The internet and then social platforms imploded all of our social norms around speech, and yet somehow Facebook / Google / Twitter are supposed to recreate that whole 200-year tapestry of implicit structures and consensus, and answer all of those questions, from office parks in the San Francisco Bay Area, for both the USA and Myanmar, right now. We want them to Fix It, but we don't actually know what that means.   

You can see a microcosm of this in the US debate abut political ads on Facebook. Do you run ads that tell lies? Newspapers do, and US TV stations aren't allowed to block ads from qualifying candidates. Meanwhile a ban on advertising is good for incumbents, who already have organic reach, and populists and trolls, who can get it, but shuts out moderates and new entrants. But a lie on Facebook, spread with money, reaches new people. Who decides? For now, one 36-year-old called Mark. 

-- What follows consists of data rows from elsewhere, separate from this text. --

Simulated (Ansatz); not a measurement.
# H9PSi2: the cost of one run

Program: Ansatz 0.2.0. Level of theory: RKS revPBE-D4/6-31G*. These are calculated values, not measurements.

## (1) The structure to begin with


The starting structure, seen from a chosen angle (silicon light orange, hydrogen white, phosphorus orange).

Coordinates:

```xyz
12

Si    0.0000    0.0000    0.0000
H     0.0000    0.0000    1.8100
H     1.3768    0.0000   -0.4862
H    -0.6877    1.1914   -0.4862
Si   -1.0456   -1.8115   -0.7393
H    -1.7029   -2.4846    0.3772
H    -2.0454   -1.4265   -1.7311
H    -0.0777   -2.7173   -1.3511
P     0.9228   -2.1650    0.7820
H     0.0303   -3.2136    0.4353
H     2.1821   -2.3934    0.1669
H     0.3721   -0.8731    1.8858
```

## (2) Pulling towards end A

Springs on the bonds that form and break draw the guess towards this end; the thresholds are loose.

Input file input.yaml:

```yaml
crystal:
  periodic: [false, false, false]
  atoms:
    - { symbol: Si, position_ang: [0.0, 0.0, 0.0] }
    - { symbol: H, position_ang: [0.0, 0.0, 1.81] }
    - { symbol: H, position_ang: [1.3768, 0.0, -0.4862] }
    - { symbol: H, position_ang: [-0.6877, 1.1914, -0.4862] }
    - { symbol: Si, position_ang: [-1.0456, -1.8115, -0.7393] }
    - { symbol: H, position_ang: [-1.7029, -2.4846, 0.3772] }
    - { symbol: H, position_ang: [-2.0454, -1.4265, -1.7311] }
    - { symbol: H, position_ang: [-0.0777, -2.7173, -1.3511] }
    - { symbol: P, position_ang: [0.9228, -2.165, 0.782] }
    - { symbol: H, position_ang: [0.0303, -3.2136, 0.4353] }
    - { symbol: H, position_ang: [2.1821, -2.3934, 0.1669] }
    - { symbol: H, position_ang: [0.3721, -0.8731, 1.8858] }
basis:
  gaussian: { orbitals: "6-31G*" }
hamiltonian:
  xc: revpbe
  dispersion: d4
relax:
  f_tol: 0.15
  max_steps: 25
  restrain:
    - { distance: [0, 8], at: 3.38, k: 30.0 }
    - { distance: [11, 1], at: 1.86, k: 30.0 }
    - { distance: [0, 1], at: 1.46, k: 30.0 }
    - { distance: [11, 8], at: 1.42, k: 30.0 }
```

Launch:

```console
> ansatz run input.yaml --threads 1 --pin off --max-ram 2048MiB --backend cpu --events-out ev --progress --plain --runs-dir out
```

This is part of the challenge: everyone at a big social media company thinks about his, but they do so very conscious that they don't have social or democratic legitimacy to make those kinds of decisions. They thought they were making a 'social app', not a systemically important part of democracy. In 2015, most people in Silicon Valley would have said censorship was bad, and also unscalable - now ML means you can at least try to scale it (with tens of thousands of human moderators) and everyone understands how bad things can get and the responsibility to do something. But what? How does a 30-something PM in Palo Alto decide the basis of political speech in Malaysia? This is why Facebook calls for regulation, and sets up advisory boards, and that might be better, but doesn't feel like the end point. I wrote last week that moderation may not be scalable, but the other question is who decides what should be 'moderated' in the first place, and we don't have a good answer to that either.